The following editorial originally appeared in The Seattle Times:
The for-profit prison operator who runs Tacoma’s Northwest ICE Processing Center was recently ordered to pay $23 million for violating Washington’s minimum wage law. For more than 15 years, immigrant detainees were paid $1 a day for labor needed to help run the facility, including cooking, cleaning and laundry.
The court’s decision should put an end to this shameful practice.
“This multibillion-dollar corporation illegally exploited the people it detains to line its own pockets,” said state Attorney General Bob Ferguson, who filed the wage suit in 2017.
U.S. District Judge Robert Bryan determined Florida-based GEO Group must turn over $5.9 million to Washington in addition to the $17.3 million it must pay in back wages to more than 10,000 detainees.
The company claimed it could pay its captive population state prison-inmate wages, but while Washington’s minimum wage law exempts government-run detention facilities, it does not include any provision for private operators. People detained by U.S. Immigration and Customs Enforcement are held in civil, not criminal, custody as their cases wind through the immigration system.
Rather than increase the detainee’s pay, the GEO Group has reportedly halted the work program pending appeal. The unsurprisingly in-character move by the company has led to guards preparing food and cleaning being ignored or falling on detainees themselves.
“It got really gross — nobody cleaned anything,” Ivan Sanchez, a 34-year-old detainee, told The Associated Press. “The guards were saying it wasn’t their job to clean the toilets.”
Fortunately, time is running out for the GEO Group in Washington. The Legislature voted this year to ban most private detention facilities in the state, slating the detention center for closure in 2025, when its contract with the federal government ends. Good.
If the federal government won’t end its dependence on privately run immigration detention facilities and prisons — which invariably place profit over people with little public accountability — the state is right to step in.

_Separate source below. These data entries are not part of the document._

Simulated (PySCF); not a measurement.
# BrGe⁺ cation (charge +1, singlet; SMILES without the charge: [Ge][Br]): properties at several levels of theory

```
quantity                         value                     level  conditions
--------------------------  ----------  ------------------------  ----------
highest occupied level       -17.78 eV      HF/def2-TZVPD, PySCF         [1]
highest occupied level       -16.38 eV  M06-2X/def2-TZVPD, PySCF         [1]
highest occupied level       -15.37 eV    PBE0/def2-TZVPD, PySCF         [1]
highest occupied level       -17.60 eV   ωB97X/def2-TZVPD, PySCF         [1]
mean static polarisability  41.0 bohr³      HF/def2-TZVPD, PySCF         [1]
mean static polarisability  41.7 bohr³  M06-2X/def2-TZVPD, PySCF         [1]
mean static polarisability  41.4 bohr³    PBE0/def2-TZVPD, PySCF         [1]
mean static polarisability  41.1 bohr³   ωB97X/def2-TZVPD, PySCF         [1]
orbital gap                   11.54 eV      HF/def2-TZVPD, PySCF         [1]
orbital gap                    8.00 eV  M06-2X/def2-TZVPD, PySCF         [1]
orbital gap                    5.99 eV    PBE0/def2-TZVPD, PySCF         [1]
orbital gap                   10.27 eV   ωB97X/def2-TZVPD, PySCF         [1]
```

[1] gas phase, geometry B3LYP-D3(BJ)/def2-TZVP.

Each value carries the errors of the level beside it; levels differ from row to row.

The GEO Group has long denied any allegations of abuse or poor treatment of detainees at facilities under its control. However, activists and the Department of Homeland Security’s own internal watchdog have consistently cataloged instances of abuse and violations of detention standards within the system.
Most recently, a report by the University of Washington’s Center for Human Rights accused the Tacoma facility of operating a “secret prison within a prison,” subjecting detainees with mental health issues and protesters to prolonged solitary confinement.
While its departure can’t come soon enough, as long as GEO Group continues to operate in the state, it must follow the law and pay workers what they’re owed.